Published: Mon 25 Jul 2016 04:09 PM
FOR IMMEDIATE RELEASE
25 July 2016
Students tell the tertiary sector to respond to industry trends
On Saturday 23 July, Jacinta Gulasekharam, Academic Vice President from Victoria University of Wellington Students’ Association (VUWSA) outlined why students desire an equitable approach to education at Voices from Tertiary Education, a two-day symposium organised by the Tertiary Education Union.
Gulasekharam summarised key findings from a recent consultation with Victoria University of Wellington (VUW) students, in which students gave feedback on how innovation could be integrated into tertiary education.
The main findings from Gulasekharam’s consultation was that Victoria students valued diversity, but felt that increasing the number of international students to meet budgetary targets was blurring the purpose of delivering higher education.
‘Tertiary institutions have enrolment and degree completion targets. However, what we found through our student consultation was that tertiary institutions were increasing their international enrolments to reach targets; but this was putting pressure on the overall quality of services and resourcing for services crucial to the student experience,’ says Gulasekharam, VUWSA’s Academic Vice President.

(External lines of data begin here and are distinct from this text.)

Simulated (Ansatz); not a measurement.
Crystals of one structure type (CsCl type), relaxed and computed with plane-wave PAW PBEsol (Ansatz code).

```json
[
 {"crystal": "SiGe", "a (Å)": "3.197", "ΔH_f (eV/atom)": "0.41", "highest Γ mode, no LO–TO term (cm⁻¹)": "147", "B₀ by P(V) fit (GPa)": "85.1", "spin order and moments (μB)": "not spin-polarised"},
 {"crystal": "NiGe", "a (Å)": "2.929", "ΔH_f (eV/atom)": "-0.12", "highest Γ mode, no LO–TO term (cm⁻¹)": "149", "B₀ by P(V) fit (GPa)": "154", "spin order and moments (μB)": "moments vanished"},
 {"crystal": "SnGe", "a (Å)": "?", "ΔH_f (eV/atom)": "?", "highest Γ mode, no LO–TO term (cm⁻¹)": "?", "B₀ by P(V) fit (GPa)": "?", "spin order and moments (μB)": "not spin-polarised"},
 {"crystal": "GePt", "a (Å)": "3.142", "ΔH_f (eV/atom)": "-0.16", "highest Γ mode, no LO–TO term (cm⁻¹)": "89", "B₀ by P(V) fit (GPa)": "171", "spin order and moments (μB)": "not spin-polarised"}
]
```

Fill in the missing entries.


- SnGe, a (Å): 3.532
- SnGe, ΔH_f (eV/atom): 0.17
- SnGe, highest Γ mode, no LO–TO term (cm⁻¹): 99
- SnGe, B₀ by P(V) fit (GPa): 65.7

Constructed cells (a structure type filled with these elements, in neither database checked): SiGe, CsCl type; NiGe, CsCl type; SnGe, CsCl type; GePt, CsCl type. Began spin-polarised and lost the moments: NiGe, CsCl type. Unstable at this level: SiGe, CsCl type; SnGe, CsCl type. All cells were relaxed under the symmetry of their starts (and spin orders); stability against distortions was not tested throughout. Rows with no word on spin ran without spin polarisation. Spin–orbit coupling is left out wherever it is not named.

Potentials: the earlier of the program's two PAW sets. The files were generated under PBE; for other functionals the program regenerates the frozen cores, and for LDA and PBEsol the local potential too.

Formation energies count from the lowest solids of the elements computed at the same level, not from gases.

Additional findings from Gulasekharam’s student consultation found that students felt more emphasis should be made on increasing soft skills, and ensuring that industry was included in informing the tertiary sector’s curriculum.
‘The tertiary world is continually evolving to keep up with a rapidly changing working world. Tertiary institutions must keep up with technological developments, trends in globalisation and sector-graduate demands so that when students graduate, their degrees are relevant to the sectors where they gain employment,’ says Gulasekharam.
Neglecting to keep up with these trends creates problems in students’ lives as tertiary education must provide students with the ability to adapt to the changing nature of the work environment. To combat this, tertiary providers needs to work together, not compete, to collaboratively improve the equity of opportunity within tertiary education.’
Another round of student consultation after the release of the Productivity Commission’s draft report in September will help shape the direction of what students believe is the New Model of Tertiary Education.
VUWSA will include VUW students in further consultation regarding the future of tertiary education, which will inform the Productivity Commission’s final report due to release February 2017.